The Real Reason We Eat Freeze-Dried Food On Long Hikes

With summer in full swing, many people are taking advantage of the weather to enjoy their favorite outdoor activities. If you're gearing up for your next big hike, there's a chance you have some of your favorite healthy snacks prepared. But have you considered more time-saving options like freeze-dried food? According to one 2020 study, freeze-dried food, which is food that is flash-frozen and then vacuum-sealed to preserve freshness, is a healthy nutritional alternative to salty snacks. The actual process of freeze drying food doesn't compromise the size and nutrient density of the final product.

While freeze-dried fruit has proven to be a healthy snack, the options don't stop at produce either. There are a variety of shelf-stable meals that are ready to eat with the addition of hot water. While there are some backpacking meals that miss the mark on flavor and consistency, brands like Mountain Rose and Good To-Go have many tasty options (via CleverHiker). The freeze-dried food industry is even expected to expand significantly in the future (per Globe Newswire). While this unique snack is becoming one of America's healthy favorites, freeze-dried food is perhaps most popular with hikers, and here's why.

Freeze-dried food has practical benefits

Now that you know freeze drying doesn't take away from a food's nutritional value, there are more reasons campers and specifically, hikers, pack freeze-dried meals for even an afternoon in the woods. First and foremost, freeze-dried food weighs less than fresh or dehydrated options, since about 98% of water is removed in the freeze-drying process (via Women's Health). According to The Takeout, each backpacking meal weighs roughly 6 ounces, making them a great choice if you're planning to carry about 20% or more of your body weight (per FarOut).

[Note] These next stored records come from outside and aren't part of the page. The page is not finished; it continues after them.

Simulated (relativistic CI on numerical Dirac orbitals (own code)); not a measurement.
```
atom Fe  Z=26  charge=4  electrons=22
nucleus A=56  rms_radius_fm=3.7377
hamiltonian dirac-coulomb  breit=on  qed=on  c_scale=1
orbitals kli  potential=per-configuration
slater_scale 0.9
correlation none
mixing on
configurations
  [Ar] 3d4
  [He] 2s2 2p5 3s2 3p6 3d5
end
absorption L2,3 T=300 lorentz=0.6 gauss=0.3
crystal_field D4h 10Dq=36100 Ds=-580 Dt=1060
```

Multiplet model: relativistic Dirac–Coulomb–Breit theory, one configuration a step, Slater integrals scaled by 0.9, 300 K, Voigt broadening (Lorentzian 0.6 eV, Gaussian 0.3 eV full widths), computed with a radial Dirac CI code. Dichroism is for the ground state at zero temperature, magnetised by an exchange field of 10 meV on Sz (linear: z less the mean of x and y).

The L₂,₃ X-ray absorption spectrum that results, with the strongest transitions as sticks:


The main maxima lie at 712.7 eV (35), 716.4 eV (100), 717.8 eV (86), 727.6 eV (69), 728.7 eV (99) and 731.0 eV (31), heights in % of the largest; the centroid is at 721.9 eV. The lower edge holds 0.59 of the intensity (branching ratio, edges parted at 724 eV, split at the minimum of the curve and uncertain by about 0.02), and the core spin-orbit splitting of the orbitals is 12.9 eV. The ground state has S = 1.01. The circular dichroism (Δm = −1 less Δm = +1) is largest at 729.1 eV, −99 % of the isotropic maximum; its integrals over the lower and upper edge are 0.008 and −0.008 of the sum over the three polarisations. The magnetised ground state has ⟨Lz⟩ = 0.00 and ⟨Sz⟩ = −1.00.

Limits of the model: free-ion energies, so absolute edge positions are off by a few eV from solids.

Another reason hikers enjoy freeze-dried meals is that they are shelf-stable and don't need refrigeration (via USDA). According to Mountain House's website, their freeze-dried meals can last up to 30 years. While that's quite a long time to have chicken and dumplings sitting in your backpack, as long as your packaged meals aren't exposed to extreme heat or cold, you can enjoy them years later without compromised taste or texture. Next time you go for a long hike, you may want to try out a few freeze-dried meals for yourself. There's nothing quite like eating hot beef stroganoff in the middle of the forest.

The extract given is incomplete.